May 17 (Bloomberg) -- Banks pushed Turkish stocks higher a day after Moody’s Investors Service raised the country to investment grade and the central bank cut interest rates to a record low.
The 16-member banking index climbed 0.8 percent to 198,791.52 points at 4:14 p.m. in Istanbul today, heading for the highest level since at least May 2001 and pushing the Borsa Istanbul National 100 index up 0.5 percent. Turkiye Garanti Bankasi AS rose 1.4 percent, while Akbank TAS added 0.5 percent and Turkiye Sinai Kalkinma Bankasi AS rose 1.9 percent.

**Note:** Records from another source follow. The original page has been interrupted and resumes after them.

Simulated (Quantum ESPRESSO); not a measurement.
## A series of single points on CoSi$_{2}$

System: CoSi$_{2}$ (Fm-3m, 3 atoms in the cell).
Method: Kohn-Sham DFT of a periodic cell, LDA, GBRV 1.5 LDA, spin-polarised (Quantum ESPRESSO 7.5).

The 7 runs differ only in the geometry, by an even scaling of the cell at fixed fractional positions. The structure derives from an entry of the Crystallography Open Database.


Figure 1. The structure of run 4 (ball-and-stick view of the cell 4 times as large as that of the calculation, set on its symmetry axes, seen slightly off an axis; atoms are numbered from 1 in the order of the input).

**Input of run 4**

Moody’s yesterday raised Turkey’s government bond ratings by one step to investment-grade Baa3. Earlier, the central bank in Ankara lowered its benchmark repo rate by 0.5 percentage point to 4.5 percent while also trimming the top and bottom ends of its so-called interest-rate corridor by the same amount to 6.5 percent and 3.5 percent, respectively.
“The Moody’s upgrade will help capital inflows shift to long-term from short-term, while helping to make the low interest rate environment sustainable,” Muge Dagistan, an analyst at FinansInvest in Istanbul, said in a phone interview today. “Both are positive for banks.” With Turkey going through “a complete re-rating,” the economy’s recovery will be stronger this year, Dagistan said.
The Turkish economy expanded 2.2 percent in 2012, down from 8.8 percent in 2011. Fitch Ratings raised Turkey to investment grade in November, while Standard & Poor’s ranks the country BB+, one level into junk. S&P may upgrade Turkey in the next six to nine months, Zsolt Papp, who manages around $2.5 billion of emerging-market debt at Union Bancaire Privee in Zurich, said in a note e-mailed today.
Turkey’s banking index advanced 22 percent this year. Akbank and Garanti, which account for a combined 52 percent of the gauge, trade at forward price-to-earnings multiples of 12 and 12.7, respectively, data compiled by Bloomberg show. That compares with 6 for Sberbank of Russia, 9.8 for Brazil’s Itau Unibanco Holding SA and 15.4 for Poland’s Bank Pekao SA.
“The central bank will continue cutting, because it’s fighting against capital inflows that risk lira appreciating too much,” Dagistan said. “These cuts will support the decline in bond yields, which in turn will allow banks to profit on their bond portfolios.”